Army, intel officials say suspected US missiles kill 12 in Pakistan’s N. Waziristan region
By Munir Ahmad, APThursday, January 14, 2010
Officials: Alleged US missiles kill 12 in Pakistan
ISLAMABAD — Suspected U.S. missiles killed at least 12 alleged militants Thursday in a compound formerly used as a religious school in Pakistan’s North Waziristan tribal region, officials said, the eighth such attack in two weeks.
The strike illustrated the Obama administration’s unwillingness to abandon its missile campaign against insurgent targets along Pakistan’s northwest border with Afghanistan. Despite Pakistani protest, the attacks have surged in number in recent days.
Nearly all the attacks in recent months have focused on North Waziristan, a segment of Pakistan’s semiautonomous tribal belt where militant networks focused on battling the U.S. and NATO in Afghanistan are based. Some of those militants are believed to have been involved in a late December attack that killed seven CIA employees in eastern Afghanistan.
It’s a region that the Pakistani military has been wary of treading, partly because groups based there have not directly threatened the Pakistani state. The army has struck truces with some of them to keep them out of its battle against the Pakistani Taliban — who have attacked Pakistan in numerous ways — in neighboring South Waziristan.

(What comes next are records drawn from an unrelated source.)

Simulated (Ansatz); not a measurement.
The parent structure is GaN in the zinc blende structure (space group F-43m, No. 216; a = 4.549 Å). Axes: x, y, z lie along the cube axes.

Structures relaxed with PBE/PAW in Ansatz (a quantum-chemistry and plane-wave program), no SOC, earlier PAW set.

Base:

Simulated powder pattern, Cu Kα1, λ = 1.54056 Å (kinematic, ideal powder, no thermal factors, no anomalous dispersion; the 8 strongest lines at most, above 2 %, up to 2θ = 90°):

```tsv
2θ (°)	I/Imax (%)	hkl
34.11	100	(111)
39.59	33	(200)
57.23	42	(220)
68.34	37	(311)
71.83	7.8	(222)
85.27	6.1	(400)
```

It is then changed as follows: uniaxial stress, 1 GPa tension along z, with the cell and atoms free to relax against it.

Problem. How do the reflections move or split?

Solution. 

At least two missiles hit the Pasalkot area of North Waziristan around 7 a.m., landing in a sprawling compound that has been used as a religious school in the past. The identities of the dead were not immediately known, an army official and an intelligence official said.
The officials spoke on condition of anonymity because they were not authorized to speak to media on the record.
The strike came as Richard Holbrooke, a U.S. special envoy to Pakistan and Afghanistan, was visiting parts of Pakistan.
The U.S. rarely discusses the covert missile campaign, though in the past American officials have lauded it as a successful tactic that has killed several top al-Qaida operatives as well as Pakistani Taliban chief Baitullah Mehsud.
Pakistan formally protests the drone-fired strikes, saying they violate its sovereignty and spur more anti-American sentiment among the population, but many analysts believe the nuclear-armed South Asian nation secretly aids the campaign.
During a Wednesday media conference with Holbrooke, Pakistani Foreign Minister Shah Mahmood Qureshi stopped short of completely ruling out the missile attacks, but said there were certain “red lines” that Washington must not cross.
“Pakistan feels that it would undermine our relationship if there is expansion of drones and if there are (U.S.) operations on the ground,” Qureshi said.